@anthais/glsync
v0.1.2
Published
CLI tool for two-way sync between GitLab and local Markdown files
Readme
glsync
Two-way sync between GitLab and local Markdown files. Manage issues, milestones, and labels as code — version-controlled, diffable, and editable in your favorite editor.
Features
- Two-way sync — pull from GitLab, edit locally, push back
- Hash-based conflict detection — never accidentally overwrite someone else's changes
- Issues as Code — store issues, milestones, and labels as Markdown files with YAML frontmatter
- Git-friendly —
.mdfiles are tracked in git, so your team shares the same view - Self-hosted GitLab support — works with any GitLab instance
Quick Start
npm install -g @anthais/glsync
cd your-project
glsync init # auto-detects git remote, prompts for token
glsync pull # pull issues, milestones, labels as .md files
# edit files in .gitlab/issues/, .gitlab/milestones/, .gitlab/labels/
glsync diff # preview changes
glsync push # push changes back to GitLabCommands
| Command | Description |
|---------|-------------|
| glsync init | Initialize config (auto-detect git remote, prompt for token) |
| glsync fetch | Fetch latest data from GitLab to local cache |
| glsync pull | Pull and write .md files from GitLab |
| glsync diff | Show diff between local files and GitLab |
| glsync push | Push local changes to GitLab |
Options
-r, --resource <type> Sync only: issues, milestones, or labels
--force Overwrite without conflict check
--backup Create .bak file before overwriting (pull only)

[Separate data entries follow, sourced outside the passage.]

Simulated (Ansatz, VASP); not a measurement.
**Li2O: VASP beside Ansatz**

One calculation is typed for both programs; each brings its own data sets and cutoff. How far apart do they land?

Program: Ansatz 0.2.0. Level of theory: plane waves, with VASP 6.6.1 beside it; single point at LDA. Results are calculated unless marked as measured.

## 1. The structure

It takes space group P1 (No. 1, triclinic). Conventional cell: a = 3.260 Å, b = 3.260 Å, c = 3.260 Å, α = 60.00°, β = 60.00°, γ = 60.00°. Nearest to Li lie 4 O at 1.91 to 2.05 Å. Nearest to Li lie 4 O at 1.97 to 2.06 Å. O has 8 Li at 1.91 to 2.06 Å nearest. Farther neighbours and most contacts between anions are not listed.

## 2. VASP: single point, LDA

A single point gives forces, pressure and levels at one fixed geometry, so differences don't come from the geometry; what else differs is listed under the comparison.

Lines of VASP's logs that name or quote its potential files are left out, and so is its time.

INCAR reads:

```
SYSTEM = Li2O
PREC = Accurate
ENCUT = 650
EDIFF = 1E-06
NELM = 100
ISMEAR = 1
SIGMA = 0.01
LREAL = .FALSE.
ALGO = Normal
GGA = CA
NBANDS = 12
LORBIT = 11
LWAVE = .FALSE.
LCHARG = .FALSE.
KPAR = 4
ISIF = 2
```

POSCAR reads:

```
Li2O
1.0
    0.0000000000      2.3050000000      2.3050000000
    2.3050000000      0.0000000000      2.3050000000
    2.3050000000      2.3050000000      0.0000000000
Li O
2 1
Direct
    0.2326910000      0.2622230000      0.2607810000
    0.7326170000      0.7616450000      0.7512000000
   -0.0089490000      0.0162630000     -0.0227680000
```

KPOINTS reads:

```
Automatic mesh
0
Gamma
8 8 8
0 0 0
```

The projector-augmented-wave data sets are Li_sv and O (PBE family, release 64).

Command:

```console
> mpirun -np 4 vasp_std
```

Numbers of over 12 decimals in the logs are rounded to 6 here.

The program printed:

--yes Skip confirmation prompt (push only)File Structure
After glsync pull, your project will look like:
.gitlab/
├── issues/
│ ├── 21.research-auto-time-tracking.md
│ └── 42.setup-ci-pipeline.md
├── milestones/
│ └── sprint-1.md
├── labels/
│ ├── bug.md
│ └── feature.md
└── .glsync/ # gitignored — config & cache
├── config.json
└── objects/Each file uses YAML frontmatter + Markdown body:
---
id: 42
iid: 10
title: Setup CI pipeline
labels:
- devops
- high-priority
milestone: Sprint 1
state: opened
---
Configure GitLab CI/CD for the monorepo...How It Works
glsync uses SHA-256 hashes to track changes on both sides:
base_hash— snapshot from the last pullserver_hash— latest state on GitLablocal_hash— current state of your local file
Push: local changed + server unchanged → safe to push
local changed + server changed → conflict (pull first)
Pull: server changed + local unchanged → safe to overwrite
server changed + local changed → conflict (use --force or --backup)No version numbers, no timestamps — just content hashes.